But anthropomorphism is a tool like any other—used to better and worse ends, in humanity’s endless pursuit to understand a complicated world. Figuring out when and how to apply such a tool is more urgent than ever, as the mass extinction snuffs out nonhuman intelligence, and new artificial systems come on line every day. How we interact with these entities, both animal and artificial, is fast becoming one of the defining challenges of this century. 

At its most basic, anthropomorphism is a form of metaphorical thinking that enables us to draw comparisons between ourselves and the world around us. It can also be understood as one of countless byproducts of what neuroscientists called theory of mind—the ability to distinguish one’s mind from the minds of others, and then infer what those others are thinking or feeling. 

Theory of mind is an important precept in all kinds of human social interaction, from empathy to deception. Even so, it remains an imperfect instrument. “The easiest access we have is to ourselves,” says Heather Roff, a researcher focused on the ethics of emerging technology. “I have a theory of mind because I know me, and you are sufficiently like me.” But an n of 1 is a fragile thing, and anyone can find themselves stumped by an individual they deem “unreadable” or by the “shock” of a culture very different from their own. 

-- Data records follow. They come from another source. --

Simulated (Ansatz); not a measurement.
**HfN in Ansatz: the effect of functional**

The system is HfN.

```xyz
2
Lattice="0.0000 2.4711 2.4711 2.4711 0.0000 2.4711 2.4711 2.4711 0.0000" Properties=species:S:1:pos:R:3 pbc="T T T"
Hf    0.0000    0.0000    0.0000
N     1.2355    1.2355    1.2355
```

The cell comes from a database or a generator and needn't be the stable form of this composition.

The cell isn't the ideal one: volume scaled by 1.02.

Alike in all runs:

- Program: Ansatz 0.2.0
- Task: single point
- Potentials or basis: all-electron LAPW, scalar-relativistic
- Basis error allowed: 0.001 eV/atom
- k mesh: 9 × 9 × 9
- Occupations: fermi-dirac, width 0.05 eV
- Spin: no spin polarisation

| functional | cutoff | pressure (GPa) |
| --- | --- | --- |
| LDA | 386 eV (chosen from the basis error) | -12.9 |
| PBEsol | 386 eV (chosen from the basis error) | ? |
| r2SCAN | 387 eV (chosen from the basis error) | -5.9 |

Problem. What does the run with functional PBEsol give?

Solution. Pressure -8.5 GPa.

Despite these challenges, humans appear to be driven to see others as minded (or, put another way, to perceive persons). We seem to reflexively believe that other entities have their own thoughts and emotions. At the same time, many people internalize beliefs that contradict the capacity for identifying personhood and routinely deny the mindedness of children, women, people of color, people with mental illness or developmental disability, and nonhuman animals.